A: "Don't talk about heroism and personal courage! Those times are over. Read General von Schönaich, who, as an old soldier, has an understanding of things, the book on war until 1930, from which you will see how the progress of scientific developments, especially gas war, must lead to a senseless mutual destruction and to a purposeless suffering that no imagination can conceive." [This seems to be a reference to the book “Vom vorigen zum nächsten Krieg” - From the previous to the next war.]

B: "I have read them, but I cannot see what technical progress has to do with morality. Of course, every war is fought with the means of its time, and a race that builds machines will also make use of its technical arsenal in battle. Since war has always included the possibility of complete destruction, it cannot be assumed in the future that consideration of its horrors, however great they may be, will hold back a determined people. There is nothing in the realm of possibilities that could not be expected from man.

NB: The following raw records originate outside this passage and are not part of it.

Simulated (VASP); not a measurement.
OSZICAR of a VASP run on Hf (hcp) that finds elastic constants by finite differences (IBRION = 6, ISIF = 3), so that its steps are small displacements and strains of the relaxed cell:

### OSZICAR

Moreover, if you want to make the progress of pacifism dependent on the progress of moral knowledge, you must admit that it is precisely the advanced peoples who must weaken themselves against the less advanced. If, therefore, you compare the enforcement function of the League of Nations with that of the police, you must first explain to me why the police have not yet abolished crime. Your League of Nations will wage its wars in the consciousness of absolute right and after the application of a certain formalities- but we were already that far in 1914."

A: "I see you are hopelessly mired in your militaristic ideology."

B: "I have been careful to stick to the facts."

A: "The facts are determined by the mind/spirit [geist]."

B: "The mind/spirit [geist] will always seek to realize itself by any means."

A: "So will pacifism."

B: "So you want to declare war on war?"

A: "Yes!"

B: "Now that’s something to be heard!"